"The truth will set you free. But first it will piss you off."

Gloria Steinem

Thursday, August 1, 2013

Further Thoughts About 1975

My previous post offered 1975 as an important date as we try to establish “when things began to go wrong” in the Delaware Valley.  The year marks the earliest appearance of a factor many people consider to be very important: “subsidized housing.”  The date is not so cut-and-dried as it seems, because Federal housing assistance programs appeared during the Great Depression, and a 1965 Act established the first housing subsidy.  However, the amendment to the Federal Housing Act known as “Section 8” that took the housing subsidy program to a new level and into the national discourse was passed in 1974; hence the significance of 1975:

If “things began to go wrong” before 1975, “subsidized housing” had very little to do with it.

As I also noted last time, my book What Killed Downtown? Norristown, Pennsylvania, From Main Street to the Malls pronounces downtown Norristown “dead” by that date.  Surely the collapse of the region’s largest center of retail commerce and services constitutes something going (very, very) wrong in Norristown.  Two conclusions must follow: (1) Norristown’s decline began before Section 8 ever saw the light of day, and (2) we must examine—and give serious weight to—other possible causes of Norristown’s decline.

1975 is certainly a significant dividing line date for Norristown, but what about the others in the Schuylkill Valley?  Can we extend the 1975 dividing line to other communities despite their individual differences?  For now, let’s shift our gaze both up and down the Schuylkill, to the other “river boroughs” (yes, I know that Norristown is no longer a borough).

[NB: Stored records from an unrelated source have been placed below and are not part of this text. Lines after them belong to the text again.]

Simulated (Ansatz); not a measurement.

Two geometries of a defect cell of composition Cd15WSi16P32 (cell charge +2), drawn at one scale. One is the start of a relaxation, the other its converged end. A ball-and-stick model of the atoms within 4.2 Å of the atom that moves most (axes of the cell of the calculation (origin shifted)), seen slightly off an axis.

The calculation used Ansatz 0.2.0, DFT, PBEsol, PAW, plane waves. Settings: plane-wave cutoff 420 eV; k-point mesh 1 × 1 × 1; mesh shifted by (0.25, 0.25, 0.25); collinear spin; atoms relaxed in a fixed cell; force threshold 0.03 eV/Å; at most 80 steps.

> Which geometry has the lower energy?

There is considerable evidence that suggests yes, 1975 is important to other communities.  Consider Conshohocken:  the differences between it and Norristown are considerable, and size is only one of them.  Yet the much tinier Conshohocken also had a downtown, smaller but relatively as bustling and vibrant to the local community.   The record shows that the deterioration of its downtown had reached such a point by 1965 that the Conshohocken Planning Commission asked the Montgomery County Planning Commission to develop an urban renewal plan.  In 1974 the borough received a multi-million Urban Renewal Grant and proceeded to bulldoze the 25 core acres of downtown, leveling buildings and evicting residents in the process.  We should consider this evidence that things had started to go wrong before the arrival of Section 8.  Even a superficial look at Conshohocken’s history suggests that the decline of Alan Wood Steel and Lee Tire, and the jobs they offered, might lie behind downtown’s demise.  In the case of Conshohocken, therefore, we are looking at economic, not social reasons behind the beginning of the borough’s decline.  Does that make sense to you, veterans of Conshohocken?  In thinking about this, don’t rule out the possibility that after 1975 subsidized housing played a major part in the borough’s continued decline, just try to place it in perspective.

And what about Pottstown?  It is closer to Norristown in size than to Conshohocken, or any other river borough, for that matter.  It developed a commercial downtown second only to Norristown among Montgomery County river boroughs, one that was the hub of its own region.  Pottstown was, however, an industrial town, and thus more like Conshohocken, although not as tied to one or two major companies.  Still, the nationwide decline in our steel and automobile industries lies behind the declining fortunes of both, and those boroughs in between.  Pottstown did not engage in urban renewal to the extent that Conshohocken did, but the responses of both boroughs were more similar than that of Norristown, which repeatedly rejected the lure of government money during the time we are discussing (much to the dismay of its own planning commission, of course).  Pottstown has also experienced more population diversity than Conshohocken, and “subsidized housing” continues to be a hot topic there.  Those who remember Pottstown may simply have more (bad) options to choose from. 

There are many variables at play here.  Still, regardless of the specific date of this or of that, what we are searching for here is what people—that means you—believe to be the most important thing that happened, and when.  But what if you can’t decide on just one thing?
If you can’t, that may be because all the options you are considering actually qualify; there may be more than one event or trend, and they might be quite different, but each important in its own way.  That is why the When remains our focus for now.  It doesn’t mean we are done with subsidized housing as a suspect in our investigation.  Far from it.


So what say you veteran residents, advocates, those who moved out of either Conshohocken or Pottstown, or for that matter, any of the boroughs in between?  When did things “start to go wrong” in your town?  Was it before—or after—1975?  Remember, we said start to go wrong.  There doesn’t have to be only one thing, or even one thing at a time.  Tell me what they are, and we will get to them in this blog.